Through the Deputy Leader of the House, I should like to thank the Leader of the House for her letter explaining why she is not here today. She is at the funeral of Gloria Taylor, Damilola Taylor’s mother. We send our love and sympathy to the Taylor family, who have suffered two terrible blows in far too short a time.

May I ask the Deputy Leader of the House three questions about business, all of which are about the economy and matters about which we heard the Chancellor and colleagues speaking earlier? First, will the hon. Lady assure me that, on Monday and Tuesday, when we debate the Finance Bill, there will be time to debate adequately the working tax credit? In particular, if the Government are determined to use the credit as the method of giving back to the poor, may we debate how we can change a situation in which under a quarter of those eligible as working couples with no children obtain working tax credit, and under a third of those who earn less than £10,000 obtain it?

There is also the fact that 2 million people get working tax credit repayments that they should not get, and 1 million do not get the ones that they should. It is no good having a reliance on this system if it works so badly for so many people. I hope that the Deputy Leader of the House can assure us that on Monday or Tuesday there will be time to debate that issue instead of just saying that that is the mechanism for dealing with the Government’s recent difficulties.

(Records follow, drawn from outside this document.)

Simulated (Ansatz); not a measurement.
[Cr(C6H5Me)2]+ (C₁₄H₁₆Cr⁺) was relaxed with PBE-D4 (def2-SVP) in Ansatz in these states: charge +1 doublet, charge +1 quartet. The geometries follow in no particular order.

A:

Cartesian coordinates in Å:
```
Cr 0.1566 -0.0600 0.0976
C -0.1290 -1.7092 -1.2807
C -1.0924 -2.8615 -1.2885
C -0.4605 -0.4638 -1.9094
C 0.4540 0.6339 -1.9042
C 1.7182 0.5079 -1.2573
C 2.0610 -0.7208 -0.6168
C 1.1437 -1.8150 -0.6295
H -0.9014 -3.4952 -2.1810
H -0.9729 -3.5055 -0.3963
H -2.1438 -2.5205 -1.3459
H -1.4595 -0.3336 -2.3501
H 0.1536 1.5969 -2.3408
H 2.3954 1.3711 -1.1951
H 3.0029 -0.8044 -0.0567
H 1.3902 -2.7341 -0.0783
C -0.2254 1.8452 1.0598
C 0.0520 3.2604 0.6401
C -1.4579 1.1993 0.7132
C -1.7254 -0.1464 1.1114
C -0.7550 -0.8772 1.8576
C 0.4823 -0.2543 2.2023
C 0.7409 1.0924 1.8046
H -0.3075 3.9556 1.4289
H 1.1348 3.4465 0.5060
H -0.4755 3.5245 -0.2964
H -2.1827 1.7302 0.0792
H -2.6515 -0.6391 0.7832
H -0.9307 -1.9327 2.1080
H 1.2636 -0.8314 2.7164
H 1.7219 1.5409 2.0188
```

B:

On Wednesday, we have the debate that the Deputy Leader of the House announced on the remaining stages of the Energy Bill. She has heard before the exchanges about giving enough time for Opposition new clauses and amendments. May I ask specifically that we have time to debate why someone who pays their energy bills by direct debit may have fuel bills on average £400 lower than people who have prepayment meters? People who pay by prepayment meter are the poorest and those who pay by direct debit have the most stable incomes, bank accounts and the rest. If we are going to deal with the poor and energy bills we need to be able to help those people, who are clobbered most and can afford least.

One of the effects of the credit crunch appears now to be impacting on housing associations, which have to borrow in the private sector for the house building that they contribute to social housing. The Government have an ambitious target of 3 million extra homes by 2020, and an affordable housing target of approaching 100,000 homes a year by 2010-11. May we soon have a debate about achieving the objective of building the affordable homes that we need in London and across Britain? At the moment, the banks are less willing to lend, the housing associations therefore have less money to spend, and the risk is that the ambitious targets turn to nothing and people have additional housing problems in addition to all the other ones that we know about.